Longtime university benefactors make $1 million gift to the Elon Academy

Douglas G. and Edna Truitt Noiles ’44, of New Canaan, Conn., have made a $1 million gift to Elon University to support the Elon Academy, a university-run college access program for Alamance County high school students.

Doug and Edna Noiles ’44

This is the couple’s fourth major gift to the Elon Academy and the largest gift yet to support the academic enrichment program established in 2007 with the Alamance-Burlington School System.

The Elon Academy is a three-year intensive program that serves academically promising students with significant financial need and/or no family history of attending college. The year-round program seeks to inspire students to earn college degrees and to serve their communities.

“From the beginning, Doug and Edna have believed passionately in the mission of the Elon Academy and the critical role that education plays in strengthening our community,” says Elon President Leo M. Lambert. “Doug and Edna believe that quality education is a birthright and through their generosity, they are helping to transform young lives.”

Doug and Edna Noiles are among Elon’s most generous benefactors. In 2003, they made a $1 million gift to endow the Vera Richardson Truitt Center for Religious and Spiritual Life on campus. They also have made several major gifts to the Elon Academy, including a $220,000 gift to fund the first year of the program, which opened in summer 2007.

“Doug and I recognized that our deep concern for early education needed to be expanded to students who had the potential for higher education but were not getting the preparation they needed to go on to that level,” Edna Noiles says. “We recognized the need to create an environment where these students could first learn what the word ‘scholar’ meant and then know they could become one. This was a work waiting for Elon’s participation.”

“I have always felt the excitement of learning, and I just want to share that excitement with others,” Doug says. “One idea opens a person up to another idea, and once you get started, it’s hard to stop it.”

The couple’s $1 million gift will support endowment and annual operations of the academy and supports one of the priorities of the Ever Elon Campaign. Deborah Long, professor of education and Elon Academy director, says ongoing private support for the program is critical.

“This generous gift from Doug and Edna is an investment in the Alamance County community,” Long says. “The need for higher education is not going away, which is why additional endowment gifts to the Elon Academy are so important. We are making a long-term commitment to young people and families of Alamance County, and endowment gifts allow us to do that by funding the Elon Academy in perpetuity.”
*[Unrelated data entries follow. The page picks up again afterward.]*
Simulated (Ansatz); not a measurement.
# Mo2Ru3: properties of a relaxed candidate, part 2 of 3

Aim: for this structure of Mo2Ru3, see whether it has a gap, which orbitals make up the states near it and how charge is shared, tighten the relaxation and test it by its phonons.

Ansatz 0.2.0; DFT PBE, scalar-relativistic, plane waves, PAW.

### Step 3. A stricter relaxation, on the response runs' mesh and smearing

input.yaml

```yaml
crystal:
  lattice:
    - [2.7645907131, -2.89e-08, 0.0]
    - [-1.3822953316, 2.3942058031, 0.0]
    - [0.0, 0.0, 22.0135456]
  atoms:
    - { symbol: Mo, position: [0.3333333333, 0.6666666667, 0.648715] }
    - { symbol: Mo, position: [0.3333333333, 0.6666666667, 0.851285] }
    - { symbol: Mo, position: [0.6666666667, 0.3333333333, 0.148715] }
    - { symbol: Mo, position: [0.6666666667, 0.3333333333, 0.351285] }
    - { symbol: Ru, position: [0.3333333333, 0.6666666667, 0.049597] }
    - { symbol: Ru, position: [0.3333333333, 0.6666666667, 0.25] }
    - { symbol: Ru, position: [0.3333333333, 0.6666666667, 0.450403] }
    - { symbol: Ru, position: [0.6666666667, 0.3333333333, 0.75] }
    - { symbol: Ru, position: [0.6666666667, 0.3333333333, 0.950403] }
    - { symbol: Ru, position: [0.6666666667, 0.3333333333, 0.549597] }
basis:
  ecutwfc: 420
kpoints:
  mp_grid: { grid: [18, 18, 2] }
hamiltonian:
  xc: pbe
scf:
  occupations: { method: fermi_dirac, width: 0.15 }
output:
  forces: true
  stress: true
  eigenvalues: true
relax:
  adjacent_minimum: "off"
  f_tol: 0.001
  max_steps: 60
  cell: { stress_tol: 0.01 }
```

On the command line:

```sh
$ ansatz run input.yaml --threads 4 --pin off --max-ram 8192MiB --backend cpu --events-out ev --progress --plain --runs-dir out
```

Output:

Elon faculty members who serve as lead teachers and Elon student mentors have learned a lot from the academy students.

“They can teach us how to teach them,” Long says. “They also bring gifts to us, including resiliency, determination, a hunger for learning and the desire to succeed.”

The Elon Academy combines intensive four-week summer residential experiences at Elon with a variety of academic and enrichment activities throughout the school year. The first class of 22 students is scheduled to graduate this spring.